This year had a promising start last winter but the rest of the year has been uninspiring. There have been some watchable shows but the best ones have been sequels. What’s missing are those special shows that feel new and exciting.
That aside, this season still has some new shows that seem interesting enough for me to recommend as “possibly worth your time.” Here they are, with the most promising first.
You can’t go far wrong with Natsume Yujin-cho 5 (Natsume Yuujinchou Go) (Crunchyroll). This is the fifth season of the critically-acclaimed series previously called Natsume’s Book of Friends in English. The writing remains as excellent as ever. If you are a fan of the earlier seasons then you shouldn’t miss this.
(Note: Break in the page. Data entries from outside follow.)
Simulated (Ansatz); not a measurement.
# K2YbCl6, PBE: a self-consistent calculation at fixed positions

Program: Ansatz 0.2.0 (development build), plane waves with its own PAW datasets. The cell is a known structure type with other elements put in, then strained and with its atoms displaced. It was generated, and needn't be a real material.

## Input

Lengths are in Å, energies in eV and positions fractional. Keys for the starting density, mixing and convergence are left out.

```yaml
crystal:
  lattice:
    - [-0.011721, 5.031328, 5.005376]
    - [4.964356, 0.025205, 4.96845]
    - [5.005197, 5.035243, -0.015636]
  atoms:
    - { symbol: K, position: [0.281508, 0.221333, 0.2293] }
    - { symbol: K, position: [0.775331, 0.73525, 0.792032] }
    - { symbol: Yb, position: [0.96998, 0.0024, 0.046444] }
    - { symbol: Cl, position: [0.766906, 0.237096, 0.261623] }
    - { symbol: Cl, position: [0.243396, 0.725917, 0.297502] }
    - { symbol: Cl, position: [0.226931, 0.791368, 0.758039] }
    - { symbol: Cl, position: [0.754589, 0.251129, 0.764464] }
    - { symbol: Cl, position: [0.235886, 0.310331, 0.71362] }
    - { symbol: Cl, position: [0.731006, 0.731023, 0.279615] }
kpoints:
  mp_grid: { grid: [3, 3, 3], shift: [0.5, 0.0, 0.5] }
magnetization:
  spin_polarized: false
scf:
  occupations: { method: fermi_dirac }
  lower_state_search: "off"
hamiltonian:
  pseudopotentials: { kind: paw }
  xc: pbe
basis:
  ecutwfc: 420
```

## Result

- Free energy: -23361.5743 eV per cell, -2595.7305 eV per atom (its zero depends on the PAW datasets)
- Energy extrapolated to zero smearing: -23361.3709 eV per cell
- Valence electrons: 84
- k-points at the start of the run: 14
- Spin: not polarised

If you aren’t familiar with the series it’s worth checking out, but I’d recommend that you watch at least the first season before watching this. (That’s the first 13 episodes here.)
Poco’s Udon World (Udon no Kuni no Kin-iro Kemari) (Crunchyroll) is yet another adorable-little-kid anime, with the twist that this time the kid isn’t human. A lonely 30-year-old man goes back “temporarily” to his home town and ends up adopting a shape-shifting tanuki who takes the form of a little boy.
March Comes In Like a Lion (Sangatsu no Lion) (Crunchyroll) got off to a rough start but it’s turning out to be pretty good. This is a bittersweet comedy about a morose 17-year-old Shogi prodigy living alone in a Tokyo apartment and still devastated by the sudden death of his parents. He is more-or-less adopted by a family of 3 sisters who have also lost their parents. (Shogi is a Chinese form of chess that evolved independently from the Indian game that was also ancestral to European chess.)
The first episode was pretty rough, starting in the middle of the story and relying on a confusing series of flashbacks to establish the premise. By the third episode things had fallen into place and it now looks very good.
There have been anime series about the anime industry but usually they present a romanticized view in which everyone works hard together to produce something great. Girlish Number (Crunchyroll) presents a cynical view of an industry where everyone has to pretend to be enthusiastic about a series that they all know is really crap.
The main character, an aspiring voice actress named Chitose, is very cute and naive, but the cuteness is just an act. She’s actually ruthlessly ambitious, an aspiring Eve Harrington. Acting cute is her only real talent; she’s too inexperienced to realize that she’s actually a pretty bad actress and will have to work hard to improve her skills if she’s going to get anywhere.
Flip Flappers (Crunchyroll) is an extremely offbeat take on the magical girl genre. A seemingly ordinary girl is recruited by a crazy magical girl to join an organization called FlipFlap and hunt for magical objects in bizarre parallel universes. Weird but amusing.
In Izetta: The Last Witch (Shuumatsu no Izetta) (Crunchyroll) cute girls try to defend a small alpine kingdom against the evil “Germanian Empire” in an alternate-universe version of World War II. The intent here seems to be to imitate Studio Ghibli both in style and tone, but with more fan service. (Izetta can use magic, but only at certain locations, and apparently only when scantily-clad.)
This isn’t really Ghibli quality but if you must imitate something you could do a lot worse.
I have to give credit to the producers of The Great Passage (Fune wo Amu.) I takes a lot of guts to make an anime series about lexicographers compiling a dictionary. This has to be the ultimate nerdy story about nerds.
The series focuses on a somewhat autistic young lexicographer who falls hard for his landlady’s daughter. His slightly less nerdy colleagues alternate between teasing and encouraging him.
This is being streamed on Amazon Prime Video but is not yet available in the U.S.
Did you watch Thunderbolt Fantasy? For me, it is the top anime of this year.
Drifters is also pretty good.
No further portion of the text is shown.